[Pgpool-general] Cannot add node after failure

Fernando Morgenstern fernando at consultorpc.com
Thu Dec 17 12:40:32 UTC 2009


Hello,

Sorry for the lack replies.

Before checking your email, i realized that recovery was only working  
on the nodes that pgpool was compiled. I decided to compile it on the  
others and now it works ok ( just compiled, didn't run pgpool there ).

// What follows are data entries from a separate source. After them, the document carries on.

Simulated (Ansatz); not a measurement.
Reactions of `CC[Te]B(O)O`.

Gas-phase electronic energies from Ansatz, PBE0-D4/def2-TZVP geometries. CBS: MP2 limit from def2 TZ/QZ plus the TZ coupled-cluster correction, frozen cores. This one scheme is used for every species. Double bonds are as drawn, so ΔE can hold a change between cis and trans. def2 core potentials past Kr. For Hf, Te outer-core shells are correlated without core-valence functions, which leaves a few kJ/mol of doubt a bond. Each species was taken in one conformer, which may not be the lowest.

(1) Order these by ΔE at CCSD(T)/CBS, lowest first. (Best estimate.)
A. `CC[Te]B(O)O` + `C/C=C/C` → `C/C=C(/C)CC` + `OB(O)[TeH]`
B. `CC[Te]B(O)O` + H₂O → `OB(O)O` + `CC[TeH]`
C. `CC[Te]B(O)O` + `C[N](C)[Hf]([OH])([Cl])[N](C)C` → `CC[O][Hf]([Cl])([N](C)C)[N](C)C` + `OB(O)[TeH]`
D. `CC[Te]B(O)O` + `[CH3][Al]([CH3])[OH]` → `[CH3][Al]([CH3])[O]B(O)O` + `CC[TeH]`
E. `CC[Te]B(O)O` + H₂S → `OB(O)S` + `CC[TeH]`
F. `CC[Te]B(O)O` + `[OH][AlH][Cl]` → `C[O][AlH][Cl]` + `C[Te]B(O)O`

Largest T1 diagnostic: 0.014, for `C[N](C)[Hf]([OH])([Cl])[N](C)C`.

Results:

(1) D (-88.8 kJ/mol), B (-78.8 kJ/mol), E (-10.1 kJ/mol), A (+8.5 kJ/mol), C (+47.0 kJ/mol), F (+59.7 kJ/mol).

During the last day, i have been simulating recoveries by killing  
postgres and shutting down servers randomly. Most of the time,  
recovery is perfectly done, but there are some specific cases when  
pcp_recovery_node reports that the command is complete but the  
recovery isn't done ( eg.: some databases that i created while the  
failed node was down, are not present when it starts up ).

I tried to isolate the log messsages of when this behaviour happens  
and here it is http://pastebin.ca/1718115

I really don't see anything different, but the fact is that some data  
is missing on node 1, which is being recovered.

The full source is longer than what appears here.